In the final portion of the chapter, we consider the effects of mirror-reversing a painting and, more generally, left and right in pictorial space. These effects suggest that some pictorial anisotropies, such as profile orientation, reflect the influence of lateralized brain functions, whereas others, such as the tendency to look at a picture from left to right, are cultural conventions.
Figure 6.1
Quartz crystals. From the Nobel Prize address of V. Prelog, 1976.
Figure 6.2
Horns of Marco Polo’s sheep (Thompson, 1969). Reprinted with the permission of Cambridge University Press.
Figure 6.3
Floor pattern from the palace at Tiryns, Greece. Note that the two sides of a vertebrate are enantiomorphs (Swindler, 1929). Used by permission of Yale University Press.
Figure 6.4
Stylized bear from the Tsimshian Indians of the north Pacific coast. Note that the right and left sides of this or any other pattern with a vertical axis of symmetry are enantiomorphs (Boas, 1955).

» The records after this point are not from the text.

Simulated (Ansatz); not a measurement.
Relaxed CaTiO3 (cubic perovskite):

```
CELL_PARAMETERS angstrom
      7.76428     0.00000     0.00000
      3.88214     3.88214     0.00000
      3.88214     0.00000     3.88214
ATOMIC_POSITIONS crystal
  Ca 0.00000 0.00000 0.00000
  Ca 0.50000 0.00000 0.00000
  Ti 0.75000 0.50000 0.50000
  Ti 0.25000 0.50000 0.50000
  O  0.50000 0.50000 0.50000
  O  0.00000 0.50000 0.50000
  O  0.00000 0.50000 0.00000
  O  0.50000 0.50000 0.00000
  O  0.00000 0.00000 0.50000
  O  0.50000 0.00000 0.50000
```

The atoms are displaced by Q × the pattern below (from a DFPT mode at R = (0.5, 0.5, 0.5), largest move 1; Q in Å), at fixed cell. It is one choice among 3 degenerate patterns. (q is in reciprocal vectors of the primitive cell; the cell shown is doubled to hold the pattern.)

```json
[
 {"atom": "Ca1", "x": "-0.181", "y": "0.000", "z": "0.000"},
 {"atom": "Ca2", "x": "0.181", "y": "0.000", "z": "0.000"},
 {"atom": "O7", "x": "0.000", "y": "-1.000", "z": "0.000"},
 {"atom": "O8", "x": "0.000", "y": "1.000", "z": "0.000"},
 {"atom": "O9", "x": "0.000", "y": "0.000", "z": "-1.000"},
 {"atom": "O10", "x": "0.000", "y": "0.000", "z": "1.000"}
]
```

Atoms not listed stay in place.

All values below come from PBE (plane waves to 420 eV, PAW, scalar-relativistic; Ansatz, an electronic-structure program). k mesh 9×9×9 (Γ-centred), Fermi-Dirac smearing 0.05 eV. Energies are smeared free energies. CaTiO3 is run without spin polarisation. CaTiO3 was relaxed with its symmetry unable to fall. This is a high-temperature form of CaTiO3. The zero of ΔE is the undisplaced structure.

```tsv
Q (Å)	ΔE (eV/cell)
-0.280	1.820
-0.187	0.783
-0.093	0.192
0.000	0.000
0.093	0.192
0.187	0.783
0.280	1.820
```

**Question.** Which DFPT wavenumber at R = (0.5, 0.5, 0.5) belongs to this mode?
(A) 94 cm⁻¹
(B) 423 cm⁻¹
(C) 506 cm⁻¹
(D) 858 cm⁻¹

LEFT, RIGHT, AND COSMOLOGY
Is there a “left” and “right” in the universe? Newton said yes, and Leibnitz said no. Newton thought that the coordinates of space were absolute and “God-given.” Leibnitz attacked this view and argued that left and right were “in no way different from each other.”1 Kant was puzzled by enantiomorphs for decades and this led him to side with Newton.2 For Kant the difference between left and right mirror images was literally “inconceivable.” They could only be distinguished through intuition, through the a priori structure of the mind, and therefore, for Kant, the a priori left-right structure of the universe.3 Until very recently, however, cosmologists agreed with Leibnitz: the universe was symmetrical and right and left were arbitrary human conventions.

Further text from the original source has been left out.